Guests on Thursday’s Wake up with the Whale Cruise saw 6 different Humpbacks. Our close-by Humpbacks were all surfacing, spouting, and then sounding again…but we did see some pec slapping and a full breach about a half a mile away from us. The coolest sighting of the morning though, was not of a Humpback Whale…but of a whale shark who was swimming in front of the Hilton Waikoloa Village Hotel. Whale sharks are a pretty rare find for us — they’re the biggest sharks (and the biggest fish) in the ocean. Growing to about the same length as a fully grown Humpback, they spend their lives mostly by themselves, constantly swimming to move water over their gills so they don’t drown. If you were to look into a whale shark’s 5 foot wide mouth, you’d see about 3000 tiny teeth…but the shark doesn’t use them to bite or chew. In fact, whale sharks spend most of the day filtering the ocean for plankton, tiny fish, and fish eggs.
On our 10:00 Whale Watch Cruise from Kawaihae, we saw a spout almost immediately after leaving the harbor, so we headed over to it. This whale sounded before we arrived, and stayed underwater for about 20 more minutes, surfacing in a place none of us expected it to be (Humpbacks can be pretty unpredictable). We saw 8 more Humpbacks throughout the course of this cruise…all of them were surfacing, spouting and sounding (giving us some great views of their wide flukes).
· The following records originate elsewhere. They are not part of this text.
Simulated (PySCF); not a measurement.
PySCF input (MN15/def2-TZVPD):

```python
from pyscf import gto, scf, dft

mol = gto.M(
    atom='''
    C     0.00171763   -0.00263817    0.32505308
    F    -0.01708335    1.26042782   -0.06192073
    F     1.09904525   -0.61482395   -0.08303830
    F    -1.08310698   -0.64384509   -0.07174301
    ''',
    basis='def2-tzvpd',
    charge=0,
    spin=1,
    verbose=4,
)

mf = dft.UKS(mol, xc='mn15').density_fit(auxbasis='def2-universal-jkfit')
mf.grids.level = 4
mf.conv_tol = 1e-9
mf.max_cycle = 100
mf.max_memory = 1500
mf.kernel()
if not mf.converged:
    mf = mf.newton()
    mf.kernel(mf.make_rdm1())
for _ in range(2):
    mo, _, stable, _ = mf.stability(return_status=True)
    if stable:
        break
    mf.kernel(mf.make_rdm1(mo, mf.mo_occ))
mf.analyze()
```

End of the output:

On our Whales and Cocktails Cruise we saw 4 different Humpbacks — one pod of two sounded about 400 yards away from us, so we motored over to where we thought they might be, and after about 13 minutes, they surfaced and spouted just 100 yards away. We watched them through two cycles of surfacing, spouting and sounding, and both times they surfaced about 100 yards from us and both times we got great views of their flukes.
Mahalo and have a great weekend. I’ll send a recap of our weekend’s sightings out on Monday.
Captain Claire’s Humpback Fact of the Day: If you were surprised to read that Whale Sharks don’t have usable teeth, you may be mystified to read that Mysticetes like our Humpback Whales don’t have teeth at all! Humpbacks have approximately 270 – 400 pairs of baleen plates hanging from the top palate of their mouths ranging in length from a foot to about 3 feet long. Where the baleen is attached to the palate, it feels like a horse’s hoof — but it fringes out to form dense mats allowing the whale to “strain the soup of the ocean” when feeding. Humpback baleen is black.